Recently I was asked to help a couple, Lisa and Martin, with their relationship, and I was listening to them as they prepared a meal together. During a casual conversation, the topic of space travel came up, and Lisa mentioned the pivotal role that the Apollo missions to the moon had played in the history of space travel in the United States. Parenthetically, she marveled that men and women had traveled the incredible distance of a quarter-million miles — 250,000 miles — to that distant orbiting body.
Martin quickly interjected that the actual distance to the moon was 238,900 miles.
Lisa’s facial expression instantly changed to one of dejection, and she turned away from him to occupy herself with the task of preparing dinner instead of continuing the conversation.
I waited for a moment to see if Martin noticed what had happened, but he seemed to enjoy the opportunity to take center stage and entertain us with his knowledge. After he had talked for less than a minute, I interrupted to ask, “Did you notice what happened when you mentioned that the distance to the moon was 238,900 miles?”
“What do you mean?” he asked.
“Just a minute ago, you two were having a conversation, but now you are conducting a monologue. Lisa has disappeared from the discussion because you cut her off and corrected her unnecessarily.”
“I don’t understand.”
“She said the distance to the moon was a quarter million, or 250,000, miles.”
“But it’s really 238,900 miles.”
“So let’s look at two things. First, the number you’ve quoted is an average. The moon’s distance actually varies, so that today it might actually be 250,000 miles, and she might be right. But that’s not important. The second point is far more important. Let’s assume that you’re right and that the moon really is always 238,900 miles away. So what?! Why do you need to correct her?”
“To be accurate.”
“Ridiculous. You corrected her so you could be right. You did it for your own personal gratification. You did it for purely selfish reasons. I’m not telling you not to do this. I’m not criticizing you in any way. I’m simply pointing out why you did it so you can see it.”
“That’s not true.”
I smiled. “Now, I actually believe that you believe what you’re saying. You believe that it’s important to correct people when they say something wrong. And what I’m telling you is that for all these years you’ve been wrong in this belief. I’m telling you that correcting people in circumstances like this is utterly meaningless.”

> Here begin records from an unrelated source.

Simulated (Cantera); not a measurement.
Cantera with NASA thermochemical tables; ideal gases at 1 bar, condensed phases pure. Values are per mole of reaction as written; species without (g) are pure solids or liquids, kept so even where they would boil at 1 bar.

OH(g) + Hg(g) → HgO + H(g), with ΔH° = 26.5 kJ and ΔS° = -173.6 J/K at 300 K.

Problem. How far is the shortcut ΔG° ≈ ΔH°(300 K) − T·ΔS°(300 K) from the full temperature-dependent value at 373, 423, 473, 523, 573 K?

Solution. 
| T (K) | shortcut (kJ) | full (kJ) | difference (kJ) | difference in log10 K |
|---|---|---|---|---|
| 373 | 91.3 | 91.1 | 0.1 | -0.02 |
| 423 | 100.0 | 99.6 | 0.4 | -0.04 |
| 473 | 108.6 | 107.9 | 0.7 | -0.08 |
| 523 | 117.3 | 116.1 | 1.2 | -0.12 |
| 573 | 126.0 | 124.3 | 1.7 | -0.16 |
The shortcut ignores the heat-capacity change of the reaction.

“I don’t understand how you can say that.”
“Do you believe that everything is equally important?”
“What do you mean?” Martin asked.
“For example, I agree that knowing the distance to the moon would be important if you were on a shuttle traveling to the moon. If, however, you were in a building that was on fire, learning the precise distance to the moon would be less important than learning the location of the exits for the building. Would you agree?”
“In every moment and in every circumstance, facts and things can be ranked as to their relative importance. Now let’s go back to your conversation with Lisa. She said the moon was 250,000 miles away. Her point was not that it was precisely 250,000 miles away. She was not prescribing that you make a trip in a space shuttle based on that distance. She was simply saying that it was an incredible distance for the men and women who traveled there. She was saying that if you contemplated making the journey, you’d probably have to pack a lunch and wouldn’t be able to make the trip in your car or on a horse. She was expressing her admiration for those who had accomplished this feat, right?”
“I suppose so.”
“And what she wanted most is what everyone wants most. She wanted someone to listen to her and care about her. In this case, she wanted the person most important in her life to listen to her and care about her. That’s the single thing she wanted most. That was your job, to listen and accept her. She didn’t care one tiny bit what the actual distance to the moon was at that moment. Now, how did you do in your job of listening to your partner and caring about her?”
Martin was speechless.
I helped Martin understand that what he had done with Lisa was very common and that he had not intended to hurt her. We fail to be loving to the people around us mostly because we simply have not seen sufficient loving examples to follow. We just don’t know how to be loving. We don’t know how to listen to what’s important to our partners, so instead, we selfishly look for opportunities to be right.
Not long after the above conversation, I talked with another couple, where she said to him, “You haven’t touched me once in the past month.”
His response? “That’s not true. Remember, last week I touched you on your way out the door to work.”
This is just a variation of 238,900. He corrected the details of what she said instead of listening to what was important. What she was really saying was, “You’re not touching me and caring about me enough,” and he missed that message entirely. Instead, he focused on details that didn’t matter.
Whenever people speak, they’re offering a priceless piece of who they are, and we need to handle that offering with the appropriate care. We need to accept them and do our best to support them, which is what they need, rather than trying to correct them or manipulate them, which does such great harm to our relationships.